Internet giant Yahoo may shed its substantial holding in China's Alibaba Group and in its Japanese affiliate in transactions totalling about $18 billion, says a media report.
The deal would allow Yahoo to return some cash to the shareholders, some of whom have been agitating for better performance. It would also allow Yahoo to focus on turning around its core Internet advertising business.
The New York Times also reported that a $17 billion deal is being considered by Yahoo for sale of its investment in Yahoo Japan and lowering Alibaba stake to 15 per cent.
If the board signs off on the Alibaba and Yahoo Japan stake sale, it may decide to reject separate investment proposals worth 14 dollar-a-share from private-equity firms Silver Lake and TPG Capital, the report said.
The proposed deal -- called a tax-free cash-rich split -- would not be considered a sale under Internal Revenue Service guidelines but rather a kind of asset swap, allowing Yahoo and its Asian partners to avoid taxes.
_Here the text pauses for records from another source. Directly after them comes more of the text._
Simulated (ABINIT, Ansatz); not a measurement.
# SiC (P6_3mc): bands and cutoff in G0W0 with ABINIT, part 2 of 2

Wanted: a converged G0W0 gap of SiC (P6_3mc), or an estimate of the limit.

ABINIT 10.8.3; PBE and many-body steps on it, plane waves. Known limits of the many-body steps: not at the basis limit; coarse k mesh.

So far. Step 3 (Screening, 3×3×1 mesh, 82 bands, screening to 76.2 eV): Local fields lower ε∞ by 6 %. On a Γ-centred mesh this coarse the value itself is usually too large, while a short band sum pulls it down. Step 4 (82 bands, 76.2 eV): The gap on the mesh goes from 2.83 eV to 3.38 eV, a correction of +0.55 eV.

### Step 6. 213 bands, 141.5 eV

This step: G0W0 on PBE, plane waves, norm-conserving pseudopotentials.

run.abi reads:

Under the terms of the deal, Alibaba and Softbank, Yahoo Japan's majority owner, would create new subsidiaries that would consist of both cash and operating assets that Yahoo would like to run, the NYT reported.
Yahoo would then swap out most of its stake in Alibaba and all of its stake in Yahoo Japan for these subsidiaries, effectively selling those holdings, it added.